A FAMILY of travellers have been warned they will be locked up if they breach their antisocial behaviour order (ASBO) just one more time.

In court, members of the Smith family admitted breaking an ASBO imposed to curb their unruly lifestyle.

Magistrates warned the four "family heads" that if they ever breached the order again, they would go straight to jail.

David, 58, Thomas, 27, Richard, 26, and 20-year-old Rebbie all pleaded guilty to two breaches of the order, by camping on the same patch of private land near York twice in 12 months.

Each was given a £100 fine, to be paid off in full within one year, but Scarborough magistrates told them: "If you breach the conditions again, it will be a custodial sentence. You will go to jail."

Fred McManus, antisocial behaviour co-ordinator for Safer Ryedale, spearheaded the original ASBO, imposed at Pickering Magistrates Court in August 2005.

It was one of the first orders of its kind to target an entire family unit.

Police had received hundreds of complaints from residents about the squalor and mess in which the Smiths live.

The family had repeatedly ignored requests to moderate their behaviour - and even a High Court injunction in 2003 had failed to stop them.

Mr McManus was asked to address the court after the Smiths' guilty pleas, and outlined the many problems for local communities that the family's behaviour had created.

After the case, Mr McManus told the Evening Press: "Although there may be some disappointment in the community that a custodial sentence was not awarded, the court made it very clear to the defendants that any future breach of the order will result in a prison sentence.

"I shall be working very closely with the police in Ryedale to ensure that the order is not breached.

"If it is, however, appropriate action will be taken."

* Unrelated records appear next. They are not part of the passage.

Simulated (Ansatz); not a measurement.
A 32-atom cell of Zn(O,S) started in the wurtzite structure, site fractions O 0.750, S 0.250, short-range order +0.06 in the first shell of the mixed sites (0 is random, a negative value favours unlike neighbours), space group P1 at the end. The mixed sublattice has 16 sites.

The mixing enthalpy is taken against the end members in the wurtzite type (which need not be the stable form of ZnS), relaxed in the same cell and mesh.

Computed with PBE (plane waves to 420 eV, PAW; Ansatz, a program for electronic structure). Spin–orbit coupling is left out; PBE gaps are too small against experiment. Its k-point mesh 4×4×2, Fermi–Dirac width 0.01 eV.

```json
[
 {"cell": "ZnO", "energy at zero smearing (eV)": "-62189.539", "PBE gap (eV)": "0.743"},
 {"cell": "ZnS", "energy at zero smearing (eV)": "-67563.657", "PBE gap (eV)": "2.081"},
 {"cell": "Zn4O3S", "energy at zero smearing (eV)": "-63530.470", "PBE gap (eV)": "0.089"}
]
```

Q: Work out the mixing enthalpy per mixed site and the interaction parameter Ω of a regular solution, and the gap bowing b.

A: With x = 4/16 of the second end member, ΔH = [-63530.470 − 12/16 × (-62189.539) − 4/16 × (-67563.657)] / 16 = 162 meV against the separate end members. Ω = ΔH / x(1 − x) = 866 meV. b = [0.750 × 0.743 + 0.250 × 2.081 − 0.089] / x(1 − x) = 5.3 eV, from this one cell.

The Smiths breached their ASBO on January 17 this year, when they camped on land belonging to the Yorkshire Wildlife Trust at Flaxton, near York, without the consent of the owner.

They had also already camped on that land less than a year previously, and therefore broke another of the terms of the order.

Last month the Evening Press interviewed the Smith family - a few weeks after they breached their ASBO.

At the time, Robin Smith, 23, said: "We try to follow the rules of the ASBO, but it is hard to remember exactly where we've been and work out what a mile away is.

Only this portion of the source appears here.